Gold prices fell for the fourth consecutive week, but selling momentum seemed to slow after the extended spell of losses. Global spot gold prices fell to $1,074 per ounce on Thursday and recovered low to close at $1,083.91 on Friday, ending the week almost flat (down 0.54 per cent). Though the terrorist attacks on Paris roiled the world at the fag end of the trading session, the reaction to that event was muted. Going forward, if at all there is any rush towards gold as a safe haven, this may come about only after the political repercussions of the attack become clear over the next couple of weeks.

There were no major data releases from the US except for the retail sales data which came in on Friday. The expectation of a December rate hike from the US Federal Reserve kept the gold markets in suspense, but the constant flip-flops on this issue seem to be leading to market fatigue, with the news having less impact of late.

But other precious metals recorded strong moves last week, mainly on Fed news. Silver and platinum tumbled in the past week, unlike gold. Silver fell 3.5 per cent to close at $14.26 per ounce. Platinum tanked 8.7 per cent to close the week at $859.5 per ounce. On the domestic front, both the gold and the silver futures contract traded on the Multi Commodity Exchange (MCX) fell for the fourth consecutive week, with any Diwali-related buying making no impact on prices. Since it was a very short trading week due to festival holidays, the domestic prices were largely influenced by global price movements. MCX gold futures contract fell 0.6 per cent and has closed at ₹25,372 per 10 gm. The silver contract closed down by 3 per cent at ₹33,845 per kg last week.

The week ahead

While the markets will watch for the political fallout of the Paris attacks, this week is also packed with important data releases from the US. Industrial production and the consumer price index inflation data will be released on Tuesday. This will be followed by the housing starts number and the minutes of the US Federal Reserve’s October meeting on Wednesday. The regular weekly unemployment claims data is due on Thursday.
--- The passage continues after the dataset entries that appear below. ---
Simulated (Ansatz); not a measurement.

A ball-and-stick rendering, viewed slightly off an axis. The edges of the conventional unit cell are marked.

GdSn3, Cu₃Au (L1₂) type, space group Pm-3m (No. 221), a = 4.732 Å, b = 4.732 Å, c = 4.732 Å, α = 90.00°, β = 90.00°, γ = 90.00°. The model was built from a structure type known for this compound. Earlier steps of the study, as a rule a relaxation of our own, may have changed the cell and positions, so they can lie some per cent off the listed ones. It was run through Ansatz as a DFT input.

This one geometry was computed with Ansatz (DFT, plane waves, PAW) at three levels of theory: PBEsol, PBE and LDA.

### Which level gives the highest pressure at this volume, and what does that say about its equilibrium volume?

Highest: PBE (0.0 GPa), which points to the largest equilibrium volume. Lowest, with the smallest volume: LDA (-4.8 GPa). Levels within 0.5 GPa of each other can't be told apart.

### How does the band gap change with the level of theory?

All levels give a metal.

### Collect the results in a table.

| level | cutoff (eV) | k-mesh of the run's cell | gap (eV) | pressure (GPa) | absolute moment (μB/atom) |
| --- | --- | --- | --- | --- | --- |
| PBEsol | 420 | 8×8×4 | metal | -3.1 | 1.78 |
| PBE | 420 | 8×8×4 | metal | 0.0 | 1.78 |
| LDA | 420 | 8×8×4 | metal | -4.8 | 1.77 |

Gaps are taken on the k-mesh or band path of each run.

The rally in the dollar index (99) paused last week and it was range-bound. But any strong data release from the US this week could trigger a fresh rally in the index, pressuring gold. On the charts, the dollar index has strong support in the 98.50-98 zone, which is likely to limit the downside. A test of the psychological resistance at 100 is possible in the coming days. A strong break above 100 will open the doors for a fresh rally to 101.80 — a key 61.8 per cent Fibonacci retracement resistance level.

On the charts

The price action on the charts last week reflects indecisiveness in the market. However, the view remains bearish as long as the price trades below the resistance at $1,100. A fall to test the next support at $1,065 is possible in the coming days.

A further break below $1,065 can drag the yellow metal lower to $1,055 and $1,050.

Key resistance is in the $1,100-$1,110 zone. The downside pressure will ease only if the gold price breaks above $1,110. The next targets will be $1,135 and $1,150.

On the domestic front, the MCX gold futures contract has resistance at ₹25,550. As long as the contract trades below this resistance, a fall to ₹25,150 and ₹25,000 cannot be ruled out this week. Significant support for the contract is in the ₹25,000-₹24,900 zone. A strong bounce from this support zone could halt the downtrend and trigger a reversal rally to ₹25,500 or even ₹26,000 thereafter. But if the contract extends its fall below ₹24,900, then it can target ₹24,500.

The MCX silver futures contract has resistance at ₹34,500. The outlook is bearish. A fall to ₹33,300 looks likely in the coming days. A further break below ₹33,300 will see the contract extending its fall to ₹33,150 and ₹33,000 thereafter. The downside pressure will ease only if the contract manages to breach above ₹34,500 decisively. Such a break can take the contract higher to ₹35,000 and ₹35,500.